You hit me with a flower


One-star reviews such as:
The Catcher in the Rye by J.D. Salinger (1951)
"So many other good books... don't waste your time on this one. J.D. Salinger went into hiding because he was embarrassed."
...always remind me of the 'Review of Winslow Homer Show at LA County Museum' from Steve Martin's Cruel Shoes, pictured above. (I have a first edition -- Putnam, 1977 -- sitting in storage with the rest of my books.) In addition to his many other talents, Steve Martin may have predicted the internet.

Now, more seriously, Time's Lev Grossman has examined the phenomenon of "it sucks / it rocks" reader reviews in depth:
It's a basic but still weird fact about books that two people's experiences of the same book can be radically different but equally valid. On the face of it it doesn't seem possible. When we read a book and find that it sucks, that doesn't feel like a personal judgment on our part, it feels like an observed fact that everybody else who reads that book should acknowledge — and if they don't acknowledge it, that means that they suck. It goes against our instincts as a reader that two people can have opposite reactions to a book, and that both reactions can be true...
Grossman concludes:
I feel like there should be more talk about the criteria by which we make literary judgments. More and more books are being published every year, but we have less of an idea than ever (what with aesthetics being dead, or at least resting) how to filter and sort and organize and canonize them, or even whether we should.
The full article is here.

The human facility and stuff

Patricia Cohen has a piece in the NYT about evolutionary theory and reading. Expect to be really bored by the subject at a dinner table near you, and soon, although it's a step forward from being lectured about evolutionary theory and the market, or how Monet only painted that way because he had cataracts. Anyways, the Professor of English is fantastically called Lisa Zunshine:
Humans can comfortably keep track of three different mental states at a time, Ms. Zunshine said. For example, the proposition “Peter said that Paul believed that Mary liked chocolate” is not too hard to follow. Add a fourth level, though, and it’s suddenly more difficult. And experiments have shown that at the fifth level understanding drops off by 60 percent, Ms. Zunshine said. Modernist authors like Virginia Woolf are especially challenging because she asks readers to keep up with six different mental states, or what the scholars call levels of intentionality.

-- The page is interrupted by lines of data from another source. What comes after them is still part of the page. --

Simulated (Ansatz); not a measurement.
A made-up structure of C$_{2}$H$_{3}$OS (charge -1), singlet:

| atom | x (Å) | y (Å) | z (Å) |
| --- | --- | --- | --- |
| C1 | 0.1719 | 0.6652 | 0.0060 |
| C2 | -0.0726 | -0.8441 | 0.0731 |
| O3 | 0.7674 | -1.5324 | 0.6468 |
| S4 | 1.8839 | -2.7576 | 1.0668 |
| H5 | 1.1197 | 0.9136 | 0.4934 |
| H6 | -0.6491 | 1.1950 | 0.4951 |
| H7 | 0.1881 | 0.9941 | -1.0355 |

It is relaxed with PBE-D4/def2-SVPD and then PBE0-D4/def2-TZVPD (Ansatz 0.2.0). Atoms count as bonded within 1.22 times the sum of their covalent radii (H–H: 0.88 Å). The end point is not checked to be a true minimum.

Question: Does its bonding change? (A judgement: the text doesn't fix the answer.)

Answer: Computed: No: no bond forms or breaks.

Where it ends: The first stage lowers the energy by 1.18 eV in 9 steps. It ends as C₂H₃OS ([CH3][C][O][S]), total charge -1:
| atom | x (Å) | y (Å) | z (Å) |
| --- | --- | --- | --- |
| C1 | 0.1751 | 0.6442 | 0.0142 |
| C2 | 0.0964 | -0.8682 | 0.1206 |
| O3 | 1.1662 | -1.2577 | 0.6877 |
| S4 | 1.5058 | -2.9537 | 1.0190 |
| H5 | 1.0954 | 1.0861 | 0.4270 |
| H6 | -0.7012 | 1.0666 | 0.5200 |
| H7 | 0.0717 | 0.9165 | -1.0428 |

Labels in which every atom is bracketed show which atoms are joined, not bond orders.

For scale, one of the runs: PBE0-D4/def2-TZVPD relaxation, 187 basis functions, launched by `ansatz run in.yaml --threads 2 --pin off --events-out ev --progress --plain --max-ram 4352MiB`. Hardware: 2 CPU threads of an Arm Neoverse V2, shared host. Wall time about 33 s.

Perhaps the human facility with three levels is related to the intrigues of sexual mating, Ms. Zunshine suggested. Do I think he is attracted to her or me? Whatever the root cause, Ms. Zunshine argues, people find the interaction of three minds compelling. “If I have some ideological agenda,” she said, “I would try to construct a narrative that involved a triangularization of minds, because that is something we find particularly satisfying.”
NB: Virginia Woolf is also challenging because she's a bit depressing. Still: Ms. Zunshine.